Love my dump trailer. Worth the $ if you can utilize it enough to justify the cost .
Dump trailers are a beautiful thing, but you need a pretty serious tow vehicle, to make a dump trailer the most practical move. Their payload to GTWR is so low, by comparison to less complex trailers, that it's a tough sell as a firewood hauler or general purpose wagon. Also, the load-in height is high, so their advantage there falls short for anyone who doesn't also have a front end loader on site while loading. Add to that that it's no fun getting tractors in and out of of them, the high COG, and they really become a better "second trailer" option for someone who already has a landscape or utility trailer.
But, to the OP, I was going to say "trailer", before even reading his post. Bholler and wishlist bring up a good point, if you're getting wood out of "extreme" locations, but for me that wouldn't outweigh the other advantages. Also, I'd bet I could get the little 5x8 utility trailer in the OP's question in and out of almost anywhere most folks could get a truck, with likely too few exceptions to really kill the deal for me.
I have both, but almost always take the trailer when fetching wood. I can list some reasons, to help you decide which is for you:
1. Wood is heavy. Wood hauling vehicles nearly always run out of payload capacity, long before they run out of space. My truck is only 1/2 ton, and squats pretty hard with 1000 lb. of wood in the bed. But my trailer has a payload around 5500 lb. You're talking about a smaller vehicle and trailer, so the numbers are different, but I'd be willing to bet the ratio is similar.
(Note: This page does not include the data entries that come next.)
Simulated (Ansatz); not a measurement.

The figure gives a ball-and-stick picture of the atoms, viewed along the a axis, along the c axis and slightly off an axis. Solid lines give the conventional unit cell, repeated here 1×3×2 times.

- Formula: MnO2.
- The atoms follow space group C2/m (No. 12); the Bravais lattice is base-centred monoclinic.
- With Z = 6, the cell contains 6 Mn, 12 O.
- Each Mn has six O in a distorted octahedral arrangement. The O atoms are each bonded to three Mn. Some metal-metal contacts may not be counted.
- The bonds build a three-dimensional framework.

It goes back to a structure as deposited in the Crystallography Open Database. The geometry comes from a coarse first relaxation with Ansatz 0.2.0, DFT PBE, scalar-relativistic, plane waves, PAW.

2. I put a winch on the front of the trailer, so I don't have to buck and lift rounds. Now I just drag full 15' logs right onto the trailer (16.2' box), drive home, and drag them off with the tractor. This is a heck of a lot easier than lifting rounds into a pickup, and then tossing them back out at home. You could do the same with 6' logs, or some other even multiple of your preferred split length, that's slightly shorter than your trailer box.
3. My trailer gets pretty banged up, but my truck stays (relatively) pretty. The truck I had owned prior to buying the trailer got real banged up, I bowed the tailgate out dragging a 48" diameter log out of the bed, and dropped at least one or two rounds on a rear fender in the course of moving several dozen cords of rounds over the years. I don't need a real pretty truck, but I do drive it for business and family, and don't want it to look like complete hell.
4. When you make one too many scrounging runs in a day, and run out of daylight on your last trip home, I don't mind letting 5000 lb. of wood sit in the trailer until I get home from work the following afternoon. I simply block the rear and crank up the tongue jack to take most of the weight off the suspension. I don't like leaving my truck squatting under a heavy load for a day or three, especially if I might need that truck to drive to work!
5. I put my saws and tools in the bed of the truck, and the wood in the trailer. No more accidentally crushing a saw, or trying to secure them on top of a load of firewood, and hope they're still there when you get home. Saws, chains, cant hook, my lunch and water, and other gear stays in the bed of the truck.
6. You'll find a million other uses for the trailer, if you choose one well-suited to your needs. I have tractors and mowers that I can haul with me to grounds work days at church, or if one needs to go to the dealer for service (thanks, John Deere electronics). When I needed to haul a boat trailer home from the sandblaster, and didn't want to drive it on hubs potentially full of sand, I simply put that trailer on my wood-haulin' trailer to bring it home. You could end your days of frustration, trying to blindly tow or back up a too-small log splitter, by simply putting it onto your utility trailer when you take it somewhere.
I guess there's one other, less quantifiable bonus:
7. Your neighbors, friends, coworkers will see you hauling loads of wood around town, and you'll become known as "the wood guy". Soon you will have so many offers for free wood, that you'll be turning down anything less than the most prime. Well, that happened with me, anyway.